Known as glacial rock flour, the silt is crushed to nano-particles by the weight of the retreating ice sheet, which deposits roughly one billion tonnes of it on the world’s largest island per year.

Professor Minik Rosing and his team at the University of Copenhagen have established the nutrient-rich mud boosts agricultural output when applied to farmland and absorbs carbon dioxide from the air in the process.

Scientists at multinational brewer Carlsberg are also investigating and have found that adding 25 tonnes of glacial rock flour per hectare increased crop yield on barley fields in Denmark by 30%.

Similarly, researchers from the University of Ghana, managed to increase maize yields by 30% using glacial rock flour to offset the impact of rain and heat on poor farmland.

The nano size of the silt’s particles is what allows plants more access to nutrients including potassium, calcium and silicon compared to normal rocky farmland.

“We are at the stage in this project where we definitely know that it works,” Rosing says. “There are many barriers between this and a big scale industry, but the potential is definitely there.”

Continued here.

Comments
  1. Saighdear says:

    Well, STOP ! first of all: a Billion tons, sure it’s not even a Billion tonnes, and is the Billion 10/6 or 10/9th power ? We already use ” Crusher Dust” since years … nothing new here to see.l

  2. oldbrew says:

    Report: The idea of applying finely-grained rock to farmland is not new and several studies have shown that by-products from mines or quarries can improve soil quality. But the method has gained interest due to the added benefit of absorbing CO2.

    Alleged benefit.

  3. Phoenix44 says:

    “…to offset the impact of rain and heat on poor farmland.”

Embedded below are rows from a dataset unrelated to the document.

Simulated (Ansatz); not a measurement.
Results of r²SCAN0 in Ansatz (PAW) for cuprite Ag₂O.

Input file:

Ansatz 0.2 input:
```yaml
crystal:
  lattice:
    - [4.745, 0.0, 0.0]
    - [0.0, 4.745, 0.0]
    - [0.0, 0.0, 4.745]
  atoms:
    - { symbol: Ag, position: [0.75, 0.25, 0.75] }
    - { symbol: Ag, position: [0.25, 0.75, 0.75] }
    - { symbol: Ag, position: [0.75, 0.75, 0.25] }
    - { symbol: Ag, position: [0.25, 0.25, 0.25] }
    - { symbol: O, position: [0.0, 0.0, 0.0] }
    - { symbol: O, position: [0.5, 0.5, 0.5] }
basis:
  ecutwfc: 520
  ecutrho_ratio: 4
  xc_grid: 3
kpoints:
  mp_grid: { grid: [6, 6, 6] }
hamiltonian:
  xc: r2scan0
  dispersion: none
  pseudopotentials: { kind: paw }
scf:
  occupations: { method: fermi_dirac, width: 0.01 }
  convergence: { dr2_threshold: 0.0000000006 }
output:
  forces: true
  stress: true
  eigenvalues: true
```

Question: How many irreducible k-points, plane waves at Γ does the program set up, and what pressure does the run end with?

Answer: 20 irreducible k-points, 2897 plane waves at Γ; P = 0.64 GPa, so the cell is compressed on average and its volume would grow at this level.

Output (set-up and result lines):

    Yes, that awful rain and heat are terrible for growing things. I mean it’s not like we use greenhouses and irrigation is it?

  4. […] Climate-friendly farming: Greenland’s melting glaciers offer an answer […]

  5. Pete Rogers says:

    I wonder if – rather than tormenting the believers by chipping away at the silliness of the theory of Anthropogenic Global Warming (AGW) – we shouldn’t take the easiest route to its dismissal and have done with it as follows. The AGW requires it to be the case that the Greenhouse Effect (GE) is responsible for the Atmospheric Thermal Enhancement (ATE) of at least 33C, but if we ask the simple abstract question “How would things be if – all else being equal – the Atmosphere was under less pressure?” we find the answer must be that it would be bigger, but with the same thermal energy content according to the 1st Law and therefore cooler – this is Charles’ law. Accordingly Gravity causes ATE to the extent that atmospheric volume is lost to compression by its force, therefore the AGW is untrue. This is not a theoretical argument against the AGW, but a consequence of the Laws of Physics so isn’t it high time to stop messing about and just drop this bomb on the AGW for its quick death?

  6. hunterson7 says:

    The soil where I live is infamous for its nutrient poor clay based soil. I have spread rock dust multiple times to amend my yard’s soil and improve the lawn and garden. For the climate crazed every day is new. That Greenland is in fact gaining ice mass is an inconvenient truth for our climate obsessed age.

  7. Gamecock says:

    ‘Known as glacial rock flour, the silt is crushed to nano-particles by the weight of the retreating ice sheet, which deposits roughly one billion tonnes of it on the world’s largest island per year.’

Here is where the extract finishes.